This question is about sylow-p groups of Sp.

I've proved these parts of the question:
A. Each sylow p-sbgrp is from order p and there are (p-2)! p-sylow sbgrps of Sp.
B. (p-1)! = -1 (mod p ) [Wilson Theorem]

I need your help in these two :
C. 1) Let G be a group of order n*p^(k) where gcd(n,p)=1 and k>=1.
Prove that the normalizers of the p-sylow sbgrps of G are conjugated
I proved it using the sylow-theorem that says that two sylow sbgrps are conjugated... I'm not sure that is the thing with the order.... Is it matter that the order is n*p^k? The argument is also true for an arbitrary group, no?

C. 2) Make use of C.1), and find the order of the normalizer of a sylow-p-sbgrp of Sp.
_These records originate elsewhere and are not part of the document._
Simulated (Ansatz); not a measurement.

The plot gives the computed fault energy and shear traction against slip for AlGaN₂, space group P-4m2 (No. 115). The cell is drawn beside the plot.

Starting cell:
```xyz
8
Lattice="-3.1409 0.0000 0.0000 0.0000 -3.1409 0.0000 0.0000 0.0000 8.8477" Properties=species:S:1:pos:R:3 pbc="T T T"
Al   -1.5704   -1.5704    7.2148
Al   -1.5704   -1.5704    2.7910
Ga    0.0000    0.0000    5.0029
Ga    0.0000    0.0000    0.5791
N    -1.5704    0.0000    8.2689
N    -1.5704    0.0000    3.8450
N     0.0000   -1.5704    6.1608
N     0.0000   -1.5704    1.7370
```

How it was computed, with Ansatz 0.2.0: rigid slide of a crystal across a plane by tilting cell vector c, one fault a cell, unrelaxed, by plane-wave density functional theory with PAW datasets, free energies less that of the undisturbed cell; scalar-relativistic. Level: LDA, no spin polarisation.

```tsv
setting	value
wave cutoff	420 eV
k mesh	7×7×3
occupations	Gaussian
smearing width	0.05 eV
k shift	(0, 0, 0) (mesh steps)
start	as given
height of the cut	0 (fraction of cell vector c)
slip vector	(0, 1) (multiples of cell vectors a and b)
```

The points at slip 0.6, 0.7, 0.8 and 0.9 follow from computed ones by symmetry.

I'm not that sure, but according to the theorem that says:
o(G)/o(N(P)) = Number of conjugates to P

We'll get that the order of the normalizer of N(P) (where P is a sylow-p-sbgrp) is p! (the order of Sp) divided by the number of conjugates to P, which are all the elements of the normalizers of the sylow-p-sbgrps...
Which means that it's p! / (p-2)!*p = (p-1)! / (p-2)! = p-1..


Verification and help are needed!!

TNX everyone